MCPEnv
An environment that exposes MCP server tools to language models using the official MCP SDK.
MCPEnv is experimental and subject to breaking changes. The API may change in future releases.
Overview
MCPEnv connects to MCP servers and exposes their tools to the model as callable functions. It manages:
- MCP server lifecycle (connection, tool discovery, cleanup)
- Persistent background event loops for server processes
- Tool call routing and error handling
- Concurrent multi-server support
MCPEnv is designed for globally available, read-only MCP servers where the same toolset can be shared across all rollouts. For per-rollout, stateful servers with mutable task-specific data, consider using a custom environment.
Inheritance
Environment
└── MultiTurnEnv
└── ToolEnv
└── MCPEnv
Constructor
MCPEnv(
mcp_servers: list[MCPServerConfig | dict] = [],
max_turns: int = 10,
error_formatter: Callable[[Exception], str] = lambda e: f"Error: {str(e)}",
**kwargs
)
mcp_servers
list[MCPServerConfig | dict]
default:"[]"
required
List of MCP server configurations. Can be MCPServerConfig objects or dicts with keys: name, command, args, env, description.
Maximum turns per rollout. Inherited from ToolEnv.
error_formatter
Callable[[Exception], str]
Function to format tool execution errors for the model.
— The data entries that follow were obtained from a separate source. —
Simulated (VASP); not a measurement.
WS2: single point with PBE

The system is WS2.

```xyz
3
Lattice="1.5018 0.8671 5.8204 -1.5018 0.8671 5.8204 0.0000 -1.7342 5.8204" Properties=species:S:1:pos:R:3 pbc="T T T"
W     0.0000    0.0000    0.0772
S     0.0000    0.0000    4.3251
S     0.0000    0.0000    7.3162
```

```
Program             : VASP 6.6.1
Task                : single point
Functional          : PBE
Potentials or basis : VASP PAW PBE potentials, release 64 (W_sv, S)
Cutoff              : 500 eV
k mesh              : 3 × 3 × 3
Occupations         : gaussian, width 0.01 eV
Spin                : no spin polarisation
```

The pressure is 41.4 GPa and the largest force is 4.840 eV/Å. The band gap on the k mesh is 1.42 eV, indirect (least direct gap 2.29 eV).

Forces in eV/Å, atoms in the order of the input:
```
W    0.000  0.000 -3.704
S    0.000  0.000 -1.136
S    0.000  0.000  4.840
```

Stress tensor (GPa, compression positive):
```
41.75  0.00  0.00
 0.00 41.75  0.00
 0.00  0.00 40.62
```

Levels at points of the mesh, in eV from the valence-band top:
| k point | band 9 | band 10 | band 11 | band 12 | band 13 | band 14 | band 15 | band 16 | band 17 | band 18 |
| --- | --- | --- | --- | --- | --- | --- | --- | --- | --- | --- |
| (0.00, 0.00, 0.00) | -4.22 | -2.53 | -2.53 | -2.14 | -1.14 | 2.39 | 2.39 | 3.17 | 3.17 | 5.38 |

Additional arguments passed to ToolEnv (dataset, rubric, system_prompt, etc.).
MCPServerConfig
@dataclass
class MCPServerConfig:
name: str
command: str
args: list[str] | None = None
env: dict[str, str] | None = None
description: str = ""
Unique identifier for the server.
Executable command to start the MCP server (e.g., "uvx", "npx", "python").
Command-line arguments for the server.
Environment variables to pass to the server process.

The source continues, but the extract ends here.